On Mon, 3 Oct 2011, Krzysztof Żelechowski wrote:
Dave Abrahams wrote:
on Sun Oct 02 2011, Andrew Sutton
wrote: I would take that to mean that singularity is independent of type.
Although many types have singular values with respect to certain operations (NULL is singular with respect to pointer dereference),
- Not every type has singular values - Some types have multiple singular values - In general, one type's singular values are distinct from another type's singular values
I don't know what you and Chris mean by "independent of type," but to me this sounds like singularity is highly dependent on type.

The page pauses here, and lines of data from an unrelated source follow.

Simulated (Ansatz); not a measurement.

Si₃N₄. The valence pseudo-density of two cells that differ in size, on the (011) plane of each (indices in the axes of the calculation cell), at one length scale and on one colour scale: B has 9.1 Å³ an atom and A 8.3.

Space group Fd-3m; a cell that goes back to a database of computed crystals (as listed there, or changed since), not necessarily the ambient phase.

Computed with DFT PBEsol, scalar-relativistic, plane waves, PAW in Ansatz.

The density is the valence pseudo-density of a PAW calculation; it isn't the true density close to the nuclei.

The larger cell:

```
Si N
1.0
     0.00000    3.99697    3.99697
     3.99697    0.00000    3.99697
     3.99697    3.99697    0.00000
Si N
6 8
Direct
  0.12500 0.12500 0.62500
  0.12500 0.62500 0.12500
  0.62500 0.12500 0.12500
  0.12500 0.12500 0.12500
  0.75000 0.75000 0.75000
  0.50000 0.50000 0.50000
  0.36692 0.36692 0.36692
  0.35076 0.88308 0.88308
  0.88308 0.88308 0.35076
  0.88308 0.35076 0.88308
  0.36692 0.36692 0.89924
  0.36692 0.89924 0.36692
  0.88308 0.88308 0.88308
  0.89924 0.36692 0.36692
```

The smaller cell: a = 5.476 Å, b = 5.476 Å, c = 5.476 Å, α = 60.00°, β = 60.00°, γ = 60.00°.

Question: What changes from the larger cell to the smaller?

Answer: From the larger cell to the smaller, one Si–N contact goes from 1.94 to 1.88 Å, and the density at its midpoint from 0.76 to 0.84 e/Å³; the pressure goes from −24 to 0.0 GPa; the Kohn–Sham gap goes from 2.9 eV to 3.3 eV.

It means iterators of the same type can be singular but need not, whereas all (valid) iterators of the same type either must support random access operations or must not, depending on the type in question.
Of course, the result of subtraction may be undefined, but it will not fail to compile. If you insist that random access iterators are things you can universally subtract, it will be a concept that applies to pairs, not to individual objects.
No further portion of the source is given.